Geneva Swanson

Christa Akkary of Publicis Media: Great Content is Key

Throughout the semester we were to find someone within the media industry whose job focuses on innovation. I chose Christa Akkary, Michigan State University graduate, and strategy planner at Zenith in New York City. Zenith is under the large wing of Publicis Media, which is a multinational advertising and public relations company. Christa started out in the media training program right after graduation through Blue 449, another wing of Publicis Media. She then moved on to the position she has now.

christa headshot

SPARTANS INNOVATE: Can you tell me a little bit about your role and past roles at Publicis Media? (what do you do, what platforms do you work on, who do you work with etc.)

AKKARY: I specifically focus on the strategy side, as opposed to activation or investment. I work on the Hudson’s Bay account, with a specific focus on two of the brands in the portfolio, Saks Fifth Avenue and Gilt.

Prior to my work on Saks and Gilt, I was at Blue 449, Zenith’s sister agency at Publicis, working on strategy for Richemont (Cartier, Chloe, Van Cleef & Arpels, Piaget, Montblanc, and others).

In short, the brands will brief us in on their business goals and objectives for the year; we put together an overarching strategy based on that; and then work with our buyers to vet out appropriate partners and build out an actionable, tactical plan that we can then execute.

As far as platforms, I typically use MediaTools, Kantar, Pathmatics, Comscore, MRI/Ipsos/Simmons on a regular basis.

What media outlets do you work with and why?
It depends on the needs of the client. Saks has a larger budget, so we are able to cover different channels from digital display, social, search out of home, magazine and newspaper. Gilt is an online only retailer, so it makes most sense to activate in a strictly digital capacity.

That said, when I worked on Richemont, many of the brands were inherently more traditional, so I planned a lot of print and some out of home in main markets.”

What do you think about the state of the media industry right now?
It is such an exciting time for media — especially for young people! Things are constantly changing, which means everyone, from CEOs and senior executives, all the way down to entry-level assistant planners. Media agencies in particular are in an interesting place because we now can act and operate in a similar way that major consulting firms do. We don’t just buy and place ads. Clients depend on us to be thoughtful and strategic in every single thing that we do—the state of their business literally depends on it.”

Is all advertising and marketing going to shift to online and social media?
I think digital and social will continue to play a major role, as that is certainly how most of us are spending our time and consuming information. That being said, I do not think it is the end all be all of media.
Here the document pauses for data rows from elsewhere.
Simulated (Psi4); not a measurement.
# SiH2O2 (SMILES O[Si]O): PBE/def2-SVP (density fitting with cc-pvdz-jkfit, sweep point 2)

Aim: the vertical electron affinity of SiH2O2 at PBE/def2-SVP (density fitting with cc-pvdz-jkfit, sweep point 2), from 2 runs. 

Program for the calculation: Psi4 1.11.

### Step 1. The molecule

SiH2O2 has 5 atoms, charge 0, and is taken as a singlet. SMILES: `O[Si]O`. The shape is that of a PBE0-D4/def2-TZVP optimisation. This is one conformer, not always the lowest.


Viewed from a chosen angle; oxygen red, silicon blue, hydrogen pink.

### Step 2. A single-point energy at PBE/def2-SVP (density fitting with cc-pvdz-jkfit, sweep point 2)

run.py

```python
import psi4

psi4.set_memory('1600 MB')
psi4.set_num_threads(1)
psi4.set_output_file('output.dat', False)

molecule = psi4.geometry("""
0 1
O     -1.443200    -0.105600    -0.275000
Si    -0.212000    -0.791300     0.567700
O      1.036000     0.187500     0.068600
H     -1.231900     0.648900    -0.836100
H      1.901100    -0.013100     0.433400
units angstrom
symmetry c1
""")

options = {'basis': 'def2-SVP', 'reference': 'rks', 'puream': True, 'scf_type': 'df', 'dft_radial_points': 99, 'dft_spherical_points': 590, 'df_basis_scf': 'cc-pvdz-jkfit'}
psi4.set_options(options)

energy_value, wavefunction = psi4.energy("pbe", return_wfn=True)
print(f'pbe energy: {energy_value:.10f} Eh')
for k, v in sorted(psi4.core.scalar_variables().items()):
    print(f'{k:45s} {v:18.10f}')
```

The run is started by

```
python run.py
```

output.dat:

There are hundreds of thousands of generic banner ads flashing on our screens every day, the influencer market is becoming way too oversaturated. Simply putting a product in an Instagram post with a popular influencer once or twice simply just won’t cut it anymore. I think creating exciting content, creative partnerships, experiential executions and thoughtful use of data and targeting are really the future.”

What is something great about the media industry as a whole?
Although it sometimes seems a bit creepy, we now are really only seeing ads that our relevant to our needs and lifestyle. Not only is this a great way for companies to ensure the most efficient use of their digital ad spend by making sure their messages are not reaching blank eyeballs, it is also great for us as consumers.

Today everything is curated to fulfill our interests and needs. I live in New York City and use the subway to commute every day. There is no reason for me to be getting served ads for a new Ford SUV, gas or car accessories. Instead, it is probably more useful if I was served advertising for a new ride-sharing service. Again, while it may seem creepy, it definitely has a mutual benefit to both the advertisers and consumers.”

Do you think more jobs and roles will be integrated into the media industry now that the internet and technology is exploding?
Yes and no. Yes, in the sense that the internet undoubtedly plays an enormous role in our day-to-day lives. No, in the sense that I do not think it will ever 100% replace traditional mediums. I do not believe that brick and mortar stores will become obsolete; I do not think people will stop watching television; and I do not think people will stop reading articles.

Rather, it is all about adapting. It’s not that people aren’t watching TV, they are just watching it in different ways than they were. It’s not that people no longer are interested in reading a fashion magazine, they are just consuming it differently.

For retail, stores are going to have to focus more on experience and integrating technology rather than pushing out masses upon masses of new product each week. Brands like Reformation and Glossier, who started off as online-only, have opened vastly popular and successful stores in a time when many retailers are closing their doors. Brands like Bonobos have made stockless stores the new norm. It’s simply about adapting.”

What do you think is a problem within the media industry? What is a set back?
I think now more than ever we are able to really effectively reach the right people at the right time in the right place. But we just need to have more thoughtful content out there. Again, you can only have so many one-off influencer posts or Buzzfeed “list” articles out there before it gets stale. (Which, in my opinion, it has). We need engaging content that will not only excite readers, but offer relevant and interesting integration opportunities for advertisers.

Anything else you would like to add about the media industry or what you do?
“The media industry is so massive and multifaceted. You can be a journalist, a strategiest, a media buyer, a media seller, a data analyst, a content producer, a project manager, the list just goes on and on. There are so many opportunities for people with so many different skillsets, which makes the field very diverse.

Now more than ever, collaboration between strategic teams, data-driven teams and creative teams is crucial. You shouldn’t only be a numbers person, or strictly a creative. You have to allow your mind to understand it all. With technology changing the way we live and work, we need to constantly be adapting, learning and working together.”

This interview was edited for length and clarity.